Passing Params to an Optimizer


A quick question regarding the code snippet below from the PyTorch Autograd Mechanics Tutorial:

model = torchvision.models.resnet18(pretrained=True)
for param in model.parameters():
    param.requires_grad = False
# Replace the last fully-connected layer
# Parameters of newly constructed modules have requires_grad=True by default
model.fc = nn.Linear(512, 100)

# Optimize only the classifier
optimizer = optim.SGD(model.fc.parameters(), lr=1e-2, momentum=0.9)

What would be the difference if I were to just pass in the entire model’s parameters? E.g.:

optimizer = optim.SGD(model.parameters(), lr=1e-2, momentum=0.9)

instead of

optimizer = optim.SGD(model.fc.parameters(), lr=1e-2, momentum=0.9)

I am a bit confused why this would matter, since we are setting requires_grad=False to every parameter of the model, besides the model.fc layer (because this layer is created as a new module, which has requires_grad=True by default.
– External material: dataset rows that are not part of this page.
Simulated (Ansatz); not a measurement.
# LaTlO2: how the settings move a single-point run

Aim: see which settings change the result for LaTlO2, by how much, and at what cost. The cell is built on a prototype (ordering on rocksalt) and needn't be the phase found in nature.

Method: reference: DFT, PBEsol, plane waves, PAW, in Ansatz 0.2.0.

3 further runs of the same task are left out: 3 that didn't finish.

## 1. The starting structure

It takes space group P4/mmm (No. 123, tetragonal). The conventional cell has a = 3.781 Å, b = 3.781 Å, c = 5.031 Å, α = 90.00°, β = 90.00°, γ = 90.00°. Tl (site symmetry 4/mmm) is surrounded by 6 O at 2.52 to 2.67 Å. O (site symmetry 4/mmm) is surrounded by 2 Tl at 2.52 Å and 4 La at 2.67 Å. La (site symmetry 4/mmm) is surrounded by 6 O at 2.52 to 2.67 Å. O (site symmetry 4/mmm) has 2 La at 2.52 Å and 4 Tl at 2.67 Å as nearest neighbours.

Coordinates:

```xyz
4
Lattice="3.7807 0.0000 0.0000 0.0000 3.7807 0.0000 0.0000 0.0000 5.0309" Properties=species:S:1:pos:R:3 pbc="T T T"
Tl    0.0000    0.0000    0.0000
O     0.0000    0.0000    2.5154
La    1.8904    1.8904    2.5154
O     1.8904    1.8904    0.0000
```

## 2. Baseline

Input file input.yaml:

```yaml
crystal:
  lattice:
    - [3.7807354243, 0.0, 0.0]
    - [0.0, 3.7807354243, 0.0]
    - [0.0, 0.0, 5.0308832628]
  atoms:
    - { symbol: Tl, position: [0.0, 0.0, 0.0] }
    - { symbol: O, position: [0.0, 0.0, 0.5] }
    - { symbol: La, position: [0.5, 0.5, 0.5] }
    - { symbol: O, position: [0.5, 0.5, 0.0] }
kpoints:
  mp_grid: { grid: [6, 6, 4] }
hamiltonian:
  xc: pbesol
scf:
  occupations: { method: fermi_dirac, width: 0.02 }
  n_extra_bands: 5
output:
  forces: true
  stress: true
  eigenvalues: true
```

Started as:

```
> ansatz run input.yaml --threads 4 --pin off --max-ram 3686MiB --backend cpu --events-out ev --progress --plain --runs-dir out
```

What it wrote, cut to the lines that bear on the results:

Thanks and I apologize if this has been asked already,

In this example it wouldn’t change the behavior, and the optimizer will just skip all parameters without a gradient.
However, “explicit is better than implicit” according to the Python Zen, so the the first approach might be cleaner.

There are some edge cases, where e.g. a parameter was trained, then frozen and should therefore not be updated anymore.
However, if you are using weight decay, this "frozen’ parameter might still be updated.
As you can see, this is not the usual use case, but might create some headache while debugging. :wink:


Wow very interesting!

Just to confirm, this edge case you are talking about would be in favor of the 2nd option right? (i.e. use all model parameters so you have the ability to freeze them during training, but risky due to weight decay)

Thanks for the reply :slight_smile:

Yes, that’s correct. However, this edge case was an “error” in some posts and rather unwanted behavior. :wink:

1 Like

I see, thanks for the clarification :slight_smile: